Twitter is a dangerous place. And I don’t say that lightly. Perhaps you’ve seen news showing that certain countries and companies spend tens of millions of dollars funding fake accounts, spreading fake news (truly fake news), and even organizing real-world events with fake accounts. I’ve learned a bit about that stuff, but I think knowing about it still doesn’t fix the fact that fake accounts dominate or at least influence many Twitter conversations and trends.
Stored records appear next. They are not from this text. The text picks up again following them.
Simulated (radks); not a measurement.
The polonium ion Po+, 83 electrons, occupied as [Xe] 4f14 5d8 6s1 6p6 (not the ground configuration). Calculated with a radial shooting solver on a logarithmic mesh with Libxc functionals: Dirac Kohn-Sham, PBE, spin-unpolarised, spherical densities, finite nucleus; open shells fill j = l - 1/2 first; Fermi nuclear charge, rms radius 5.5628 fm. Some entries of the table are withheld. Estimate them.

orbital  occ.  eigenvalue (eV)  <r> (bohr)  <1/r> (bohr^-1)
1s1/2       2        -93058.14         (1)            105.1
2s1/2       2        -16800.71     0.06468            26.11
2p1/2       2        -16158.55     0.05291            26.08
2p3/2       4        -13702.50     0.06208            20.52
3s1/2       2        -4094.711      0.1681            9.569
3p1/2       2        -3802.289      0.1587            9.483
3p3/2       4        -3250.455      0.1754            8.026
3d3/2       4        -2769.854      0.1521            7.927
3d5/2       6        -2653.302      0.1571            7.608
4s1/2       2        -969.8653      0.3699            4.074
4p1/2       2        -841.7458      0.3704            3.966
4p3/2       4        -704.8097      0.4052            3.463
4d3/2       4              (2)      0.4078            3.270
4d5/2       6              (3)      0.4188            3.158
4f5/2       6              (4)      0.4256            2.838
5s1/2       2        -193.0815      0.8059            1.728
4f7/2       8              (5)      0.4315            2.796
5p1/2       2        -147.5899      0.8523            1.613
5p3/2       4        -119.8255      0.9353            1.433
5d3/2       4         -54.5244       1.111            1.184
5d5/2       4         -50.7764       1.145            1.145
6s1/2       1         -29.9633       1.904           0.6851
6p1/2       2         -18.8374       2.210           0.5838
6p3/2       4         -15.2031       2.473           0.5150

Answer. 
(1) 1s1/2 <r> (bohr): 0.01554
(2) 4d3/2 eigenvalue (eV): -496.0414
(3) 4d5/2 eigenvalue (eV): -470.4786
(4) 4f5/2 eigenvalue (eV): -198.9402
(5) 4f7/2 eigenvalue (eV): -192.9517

With those clear findings in mind, there are certainly accounts I notice that are blatant examples. However, spotting blatant ones doesn’t mean you don’t get fooled by more convincing fake accounts. In fact, given the scale of fake accounts on Twitter as well as the presumed effectiveness for relatively low cost, you can assume that if you spend a bit of time on Twitter every day, you’ve considered fake accounts to be real people many times.
This is an article I might have written anyway, because I see suspect-looking accounts trying to steer conversations or inflame disagreements far too frequently — and, seemingly, being effective at it. However, something in particular caught my attention recently.
When someone (or some people?) broke into a bunch of high-profile, verified Twitter accounts a month or so ago — including the accounts of Elon Musk, Bill Gates, Barack Obama, and others — CleanTechnica’s account was apparently not high-profile enough (oh, me — sigh) and we were still tweeting. And we got swarmed with responses from various fake accounts. Perhaps their normal routines were disrupted because verified accounts across Twitterland were silent, but they had to work anyway. The whole thing just reinforced the point that Twitter is full of fake people trying to shape conversations.
It is easy to notice a fake account with 0 followers, a blank or ridiculous profile photo, an odd bio, and a history of clearly narrow and repetitive tweets (if you decided to spend time checking those things out), but some fake accounts were set up years ago and have even become quite popular. Even with a crappy job acting out a role and delivering a certain message on Twitter, some workers will be impressively intelligent and effective. An especially convincing fake account could find pictures of someone online (perhaps a public Facebook page with a ton of photos) and come across as very real. How would you know they aren’t?
But here’s one final note that is another reason I was compelled to write this piece. The thing is, if one tweet or one thread adjusts someone’s perspective on a topic (for example, a political candidate) just enough to achieve the overarching objective (for example, getting people to vote for someone in particular or not vote at all), then the practice is encouraged. All you need sometimes is something said the right way 100 times, or for your message to get in front of just the right person — a true social influencer — to trigger a retweet. Say, for example, that your role is to be a big Chicago Bull fan and develop a following around that, and then, once or twice a month, you put out a very strongly worded political opinion. Perhaps you’ve gained 10,000 followers who are very aligned with your basketball point of view and rather apathetic politically — that could be 10,000 out of 20,000 total followers, for example. How many of them might end up adopting your core political arguments? Who knows? But this kind of thing works enough that it is a popular method used on large scale for swaying public opinion.
All I can say at this point is: be as careful as you can to watch out for fake accounts (especially ones talented at stirring up flames), research topics in depth and from a variety of sources rather than forming opinions based on simple logic and strong claims made on Twitter with loose or no evidence, or just stay off Twitter altogether.
The same is largely true for Facebook, I presume, but I haven’t really spent time there in years, so I don’t know what it’s like these days. Reddit is surely a wonderful place for paid accounts with an agenda to thrive.
Simply doing our best individually is not going to solve the problem. These methods of social and political influence are funded because they are effective. Most people will not even put their guard up. Though, I do think the propaganda spread through social media is one of the greatest threats our society faces, so let’s all do what we can and help raise awareness of the issue.